To install numpy on Multyvac, use a Layer.

>>> multyvac.layer.create('numpy')
>>> layer = multyvac.layer.get('numpy')
>>> modify_job = layer.modify()
>>> modify_job.open_ssh_console()

multyvac@c:~$ sudo apt-get install numpy
Reading package lists... Done
Building dependency tree
Reading state information... Done
The following NEW packages will be installed:
  binutils cpp cpp-4.6 gcc gcc-4.6 libblas3gf libc-dev-bin libc6-dev libgfortran3 libgmp10 libgomp1 liblapack3gf libmpc2 libmpfr4 libquadmath0 linux-libc-dev manpages manpages-dev python-numpy
0 upgraded, 19 newly installed, 0 to remove and 0 not upgraded.
Need to get 28.8 MB of archives.
After this operation, 75.6 MB of additional disk space will be used.
Do you want to continue [Y/n]? Y
...
$ exit

>>> modify_job.snapshot()

Now that we’ve snapshot-ed a new layer, we can run numpy.add as long as we specify the layer:

>>> jid = multyvac.submit(numpy.add, 1, 2, _layer='numpy')
>>> job = multyvac.get(jid)
>>> job.get_result()
3

To see what else you can do, please consult the Layer API.

Volumes: Data Storage

If you want your job to be able to access data on the filesystem, you’ll want to use a Volume. Volumes are folders that can be mounted at any path in the Multyvac filesystem.
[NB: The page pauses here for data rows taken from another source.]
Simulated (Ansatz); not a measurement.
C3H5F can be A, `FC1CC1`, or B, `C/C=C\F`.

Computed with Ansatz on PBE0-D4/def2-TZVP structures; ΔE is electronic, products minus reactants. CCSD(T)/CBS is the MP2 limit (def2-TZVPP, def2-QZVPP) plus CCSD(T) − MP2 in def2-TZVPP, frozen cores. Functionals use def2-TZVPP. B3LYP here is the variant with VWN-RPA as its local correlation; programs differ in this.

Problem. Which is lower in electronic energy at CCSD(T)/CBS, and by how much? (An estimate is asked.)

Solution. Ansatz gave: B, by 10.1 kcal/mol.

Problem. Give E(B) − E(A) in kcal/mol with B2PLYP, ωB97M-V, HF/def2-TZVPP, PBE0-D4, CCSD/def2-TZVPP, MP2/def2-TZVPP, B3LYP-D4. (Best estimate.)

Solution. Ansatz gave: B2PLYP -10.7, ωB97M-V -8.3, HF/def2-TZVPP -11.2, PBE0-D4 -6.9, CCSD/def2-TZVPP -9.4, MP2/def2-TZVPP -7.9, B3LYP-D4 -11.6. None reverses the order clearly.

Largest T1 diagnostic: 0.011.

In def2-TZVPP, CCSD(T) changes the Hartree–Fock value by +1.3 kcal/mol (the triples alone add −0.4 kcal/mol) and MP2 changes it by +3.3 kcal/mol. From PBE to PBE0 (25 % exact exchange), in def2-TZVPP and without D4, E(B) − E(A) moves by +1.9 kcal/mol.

Here we’ll create a volume called dataset and mount it at /data.

>>> multyvac.volume.create('dataset', '/data')

Now let’s put some data (hello, world) in the volume in a file called msg.

>>> vol = multyvac.volume.get('dataset')
>>> vol.put_contents('hello, world', 'msg')

We can now run a job that can read this file:

>>> def dump_file()
...     return open('/data/msg').read()
>>> jid = multyvac.submit(dump_file)
>>> job = multyvac.get(jid)
>>> job.get_result()
JobError: Traceback (most recent call last):
  File "/usr/lib/python2.7/runpy.py", line 162, in _run_module_as_main
    "__main__", fname, loader, pkg_name)
  File "/usr/lib/python2.7/runpy.py", line 72, in _run_code
    exec code in run_globals
  File "/usr/local/lib/python2.7/dist-packages/multyvacinit/pybootstrap.py", line 10, in <module>
    res = f(*args, **kwargs)
  File "<ipython-input-4-c3c19ef9b651>", line 2, in dump_file
IOError: [Errno 2] No such file or directory: '/data/msg'

We got this error because we didn’t specify that the job should use the volume. Let’s try again:

>>> jid = multyvac.submit(dump_file, _vol='dataset')
>>> job = multyvac.get(jid)
>>> job.get_result()
'hello, world'

Working with your Local Filesystem

Volumes give you the ability to synchronize a local path with Multyvac. We say “synchronize” because if you synchronize a path multiple times, our client will only send up what has changed.

>>> vol.sync_up('/path/to/big/data', 'stuff') # takes a while
>>> vol.sync_up('/path/to/big/data', 'stuff') # takes seconds because nothing changed

Likewise, you can synchronize data from Multyvac to your local filesystem efficiently.

>>> vol.sync_down('stuff', '/path/on/your/machine')

The efficiency of synchronization comes at the cost of additional time and processing overhead. If you’re uploading small, novel files, you may prefer to use get_file() and put_file().

>>> vol.put_file('local_path', 'remote_path')
>>> vol.get_file('remote_path', 'local_path')

To see what else you can do, please consult the Volume API.